The Daily Telegraph reported this morning that Defra Secretary of State, Michael Gove, is considering adding wood pigeons to the quarry list. This would make pigeons a ‘huntable species’ during the open season, and allow them to continue to be controlled during the close season through the General Licence system to prevent serious damage to crops and for other purposes.
The pigeon population has been increasing since the 1960s, with numbers now reaching over 5 million breeding pairs in the UK alone and it is something of a historic anomaly that the wood pigeon is not on the quarry list. In the UK the Canada goose already has both a hunting season and a general licence to allow its control at other times of the year. In many European countries the wood pigeon is similarly treated both as a quarry species and an agricultural pest to be managed.
If Defra does push ahead with this proposal it must be realistic about the open season. Part of the pigeon’s success is that it breeds almost all year round so it would be almost impossible to set a season when at least some pigeons were not breeding. As Defra notes in its new General Licence, however, the peak breeding season is from May to September and any season should be aimed at giving the pigeon some additional protection during that period.

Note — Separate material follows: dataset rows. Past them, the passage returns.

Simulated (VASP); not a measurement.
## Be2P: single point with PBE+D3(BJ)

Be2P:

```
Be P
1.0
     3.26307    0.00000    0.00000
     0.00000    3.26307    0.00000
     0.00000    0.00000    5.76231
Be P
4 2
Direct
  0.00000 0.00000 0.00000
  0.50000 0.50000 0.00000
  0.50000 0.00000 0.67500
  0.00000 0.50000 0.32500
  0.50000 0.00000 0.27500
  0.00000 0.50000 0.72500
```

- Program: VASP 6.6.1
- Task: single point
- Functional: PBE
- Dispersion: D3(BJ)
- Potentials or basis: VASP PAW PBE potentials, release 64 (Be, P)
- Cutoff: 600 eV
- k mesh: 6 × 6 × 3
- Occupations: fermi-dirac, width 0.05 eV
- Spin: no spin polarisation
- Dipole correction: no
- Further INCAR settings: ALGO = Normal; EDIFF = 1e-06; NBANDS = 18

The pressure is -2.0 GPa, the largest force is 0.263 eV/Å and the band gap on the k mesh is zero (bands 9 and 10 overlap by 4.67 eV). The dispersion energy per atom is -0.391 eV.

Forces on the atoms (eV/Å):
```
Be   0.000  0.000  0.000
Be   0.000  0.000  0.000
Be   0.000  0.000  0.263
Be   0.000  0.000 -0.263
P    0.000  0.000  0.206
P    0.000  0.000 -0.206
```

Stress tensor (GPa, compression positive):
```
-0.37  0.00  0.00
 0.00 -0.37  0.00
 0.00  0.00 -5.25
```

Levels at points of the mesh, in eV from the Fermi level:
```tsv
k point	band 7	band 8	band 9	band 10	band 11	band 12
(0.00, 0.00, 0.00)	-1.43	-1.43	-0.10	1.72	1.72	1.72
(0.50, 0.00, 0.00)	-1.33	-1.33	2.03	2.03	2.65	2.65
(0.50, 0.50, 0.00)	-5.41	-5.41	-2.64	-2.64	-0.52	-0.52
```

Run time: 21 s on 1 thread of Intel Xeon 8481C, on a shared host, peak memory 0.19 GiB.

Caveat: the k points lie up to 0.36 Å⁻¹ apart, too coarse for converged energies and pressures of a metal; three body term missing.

The fact that Defra is considering this move, and that it took back control of the licensing process from Natural England last weekend, shows at least that Ministers have understood the full seriousness of the current situation. Whilst putting the wood pigeon on the General Licence would be a welcome move it will not, however, mend the fundamental flaws in the newly published wood pigeon General Licence that farmers will still need to rely on for much of the year. Nor would it address the real problems that landowners and conservationists are currently facing managing other species like crows and magpies thanks to Natural England’s chaotic handling of the licence issue.